Total number of isomers (including stereoisomers) obtained on monochlorination of methylcyclohexane is ______.

We need to find the total number of isomers (including stereoisomers) obtained on monochlorination of methylcyclohexane.

Methylcyclohexane has a cyclohexane ring with a methyl group at C1. The distinct hydrogen positions are:

- $$CH_3$$ group (methyl hydrogens): 3 equivalent H atoms

- C1 (tertiary hydrogen): 1 H atom

- C2 and C6 (equivalent by symmetry): each has 2 H atoms

- C3 and C5 (equivalent by symmetry): each has 2 H atoms

- C4: 2 H atoms

(i) Chlorination at the methyl group:

Replacing one H on $$CH_3$$ gives a $$CH_2Cl$$ group attached to the ring.

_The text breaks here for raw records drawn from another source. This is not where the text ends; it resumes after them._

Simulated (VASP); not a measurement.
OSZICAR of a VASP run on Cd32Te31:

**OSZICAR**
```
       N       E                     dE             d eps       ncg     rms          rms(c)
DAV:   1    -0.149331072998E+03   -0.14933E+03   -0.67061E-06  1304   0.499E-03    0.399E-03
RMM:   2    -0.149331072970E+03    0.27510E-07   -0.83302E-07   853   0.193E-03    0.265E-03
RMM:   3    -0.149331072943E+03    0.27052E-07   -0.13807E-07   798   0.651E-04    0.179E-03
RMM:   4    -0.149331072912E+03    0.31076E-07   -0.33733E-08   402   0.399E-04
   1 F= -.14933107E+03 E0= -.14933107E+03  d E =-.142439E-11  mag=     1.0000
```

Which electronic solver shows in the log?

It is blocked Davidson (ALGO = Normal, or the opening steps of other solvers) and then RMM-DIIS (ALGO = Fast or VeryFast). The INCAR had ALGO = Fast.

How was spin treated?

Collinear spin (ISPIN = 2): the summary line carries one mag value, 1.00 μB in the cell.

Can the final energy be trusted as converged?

No chiral center is created. This gives 1 product.

(ii) Chlorination at C1 (tertiary position):

Cl replaces the tertiary H. C1 now bears $$CH_3$$, Cl, and two ring carbons. The molecule has a plane of symmetry through C1-C4, so no chirality.

This gives 1 product.

(iii) Chlorination at C2 (or C6):

This produces 1-methyl-2-chlorocyclohexane. Both C1 and C2 become stereocenters.

- cis-1-methyl-2-chlorocyclohexane: The two substituents are on the same side of the ring. C1 and C2 are both chiral centers with no internal plane of symmetry, giving a pair of enantiomers = 2 stereoisomers.

- trans-1-methyl-2-chlorocyclohexane: The two substituents are on opposite sides. Again, C1 and C2 are chiral centers giving a pair of enantiomers = 2 stereoisomers.

Subtotal from C2/C6 position: 4 stereoisomers.

(iv) Chlorination at C3 (or C5):

This produces 1-methyl-3-chlorocyclohexane. Both C1 and C3 are stereocenters.

- cis-1-methyl-3-chlorocyclohexane: Enantiomeric pair = 2 stereoisomers.

- trans-1-methyl-3-chlorocyclohexane: Enantiomeric pair = 2 stereoisomers.

Subtotal from C3/C5 position: 4 stereoisomers.

(v) Chlorination at C4:

This produces 1-methyl-4-chlorocyclohexane. The molecule has a plane of symmetry through C1 and C4.

- cis-1-methyl-4-chlorocyclohexane: Has a plane of symmetry, so it is achiral = 1 stereoisomer.

- trans-1-methyl-4-chlorocyclohexane: Also has a plane of symmetry, so it is achiral = 1 stereoisomer.

Subtotal from C4 position: 2 stereoisomers.

Therefore, the total number of isomers (including stereoisomers) is $$\boxed{12}$$.